Preamble. SEC Speeeeeeedddddd!!! Grown Man Football(TM)!!!!! Meh. I've said it before and I'll say it again. It's never been about conferences. It's always been about programs. South Carolina is in many crucial respects what Mizzou is trying to be. Having lived here in Columbia (SC) for the better part of a decade, if any program provides a road map for Mizzou it's the Gamecocks. After the 2005 Independence Bowl, the primary (but not the only) difference in these two programs has been the boost to recruiting that SEC exposure provides.
South Carolina, along with Arkansas, has played the role of conference outsider; the SEC's red-headed step-child that should belong, yet somehow really doesn't. At the same time, as much as any program, it has benefited greatly from the exposure provided by ESPN and CBS. So even during some dark days, at the short end of some pretty nasty butt-whoopins, complete with "chicken curse" taunts, South Carolina just kept putting money in the bank and kept its name in the faces of some pretty talented recruits. They can't all play for Alabama. For a tiny state (< 5 million), SC generates a lot of high-caliber recruits. It took time, but after a while many began to play at USC rather than jump ship to Georgia, Florida, FSU, et al.

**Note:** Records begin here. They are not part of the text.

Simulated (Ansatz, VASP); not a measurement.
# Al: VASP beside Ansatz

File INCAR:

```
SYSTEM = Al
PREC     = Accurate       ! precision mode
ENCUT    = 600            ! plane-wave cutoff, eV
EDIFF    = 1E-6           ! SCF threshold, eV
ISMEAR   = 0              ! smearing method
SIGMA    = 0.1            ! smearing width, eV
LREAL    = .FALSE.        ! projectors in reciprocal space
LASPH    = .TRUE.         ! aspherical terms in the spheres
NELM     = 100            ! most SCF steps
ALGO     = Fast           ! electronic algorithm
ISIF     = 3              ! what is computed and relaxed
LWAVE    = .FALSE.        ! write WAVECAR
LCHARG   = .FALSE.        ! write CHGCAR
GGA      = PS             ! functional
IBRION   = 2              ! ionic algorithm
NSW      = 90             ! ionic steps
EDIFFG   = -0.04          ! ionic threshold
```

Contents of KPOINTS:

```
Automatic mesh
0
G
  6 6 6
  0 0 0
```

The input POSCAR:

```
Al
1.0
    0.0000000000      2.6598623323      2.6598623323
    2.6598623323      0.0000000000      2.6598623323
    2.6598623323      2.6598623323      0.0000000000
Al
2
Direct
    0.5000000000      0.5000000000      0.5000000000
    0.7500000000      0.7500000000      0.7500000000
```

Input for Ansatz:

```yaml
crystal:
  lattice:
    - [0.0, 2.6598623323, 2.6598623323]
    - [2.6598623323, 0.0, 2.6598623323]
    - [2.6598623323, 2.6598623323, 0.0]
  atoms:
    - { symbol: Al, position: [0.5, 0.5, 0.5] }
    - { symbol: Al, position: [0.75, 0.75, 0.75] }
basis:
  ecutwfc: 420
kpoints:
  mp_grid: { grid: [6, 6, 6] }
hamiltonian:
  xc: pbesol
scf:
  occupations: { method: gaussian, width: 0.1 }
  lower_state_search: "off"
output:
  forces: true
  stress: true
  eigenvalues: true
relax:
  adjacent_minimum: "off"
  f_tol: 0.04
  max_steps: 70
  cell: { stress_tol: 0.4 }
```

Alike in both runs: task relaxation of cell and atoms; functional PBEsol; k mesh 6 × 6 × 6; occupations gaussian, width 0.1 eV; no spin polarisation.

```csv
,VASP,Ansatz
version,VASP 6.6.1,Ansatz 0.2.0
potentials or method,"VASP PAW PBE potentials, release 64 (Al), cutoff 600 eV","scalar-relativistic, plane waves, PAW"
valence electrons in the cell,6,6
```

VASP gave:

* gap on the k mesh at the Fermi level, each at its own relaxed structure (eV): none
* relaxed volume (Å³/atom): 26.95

So, in a game where we pretty much sucked from the opening kick to the final whistle, what's important to remember is that there is little reason or time to dwell on road losses. They're just not uncommon. Better programs than this have come out flat on the road, were never able to get it together, and left town sore-assed. That stings the pride, but it's rarely fatal. It's not cause for existential crisis. Evaluate. Learn what there is to learn. Move to the next one. A benefit of being in this conference--that really is about the conference--is that it's very forgiving of losses. No one is saying, "I can't believe you got blasted at South Carolina."
Onto the thoughts...
1. We need to figure out what this offensive line can be, and quickly. Every unit was bad yesterday, so I'm not signling out the offensive line. But, we need to figure out what it does well. Coming into the season, the calling card for this offense was to be balance--an ability to run or pass in almost any situation. After all the injuries and flux, and then having faced two elite defensive fronts (UGa and SCar) and one solid front (ASU), I don't know if anyone can say whether that is still true. Given the personnel we have now, should the offense be built off the quick passing game? Should it double down on running the ball to stay out of passing downs? I'm not sure anyone can know the answer, including Pinkel and Yost. That's not about finding fault. It's just to say that right now so much is in flux it's hard to know anything. We need to get some answers this week if a bowl is to be in our future.
2. In the SEC, my fear is that the difference in special teams is real. In my opinion, one "real" difference between what I see in the SEC and other conferences is devotion to the field position battle in kick coverage and return. South Carolina essentially never had poor field position in the entire game. That kind of thing goes way beyond just playing starters on special teams. SEC schools appear to devote more recruiting resources to finding "athletes" whose major contributions are on special teams. If they happen to develop into contributing position players then great. Ace Sanders is a prime example. He is still really learning to play receiver at this level, but was an immediate special teams contributor. That has not been the Pinkel modus operandi. If anything, we have been spoiled by consistent excellence in the kicking part of the kicking game until recently. However, coverage and returns have been something of an afterthought rather than central to strategy. That'll need to change.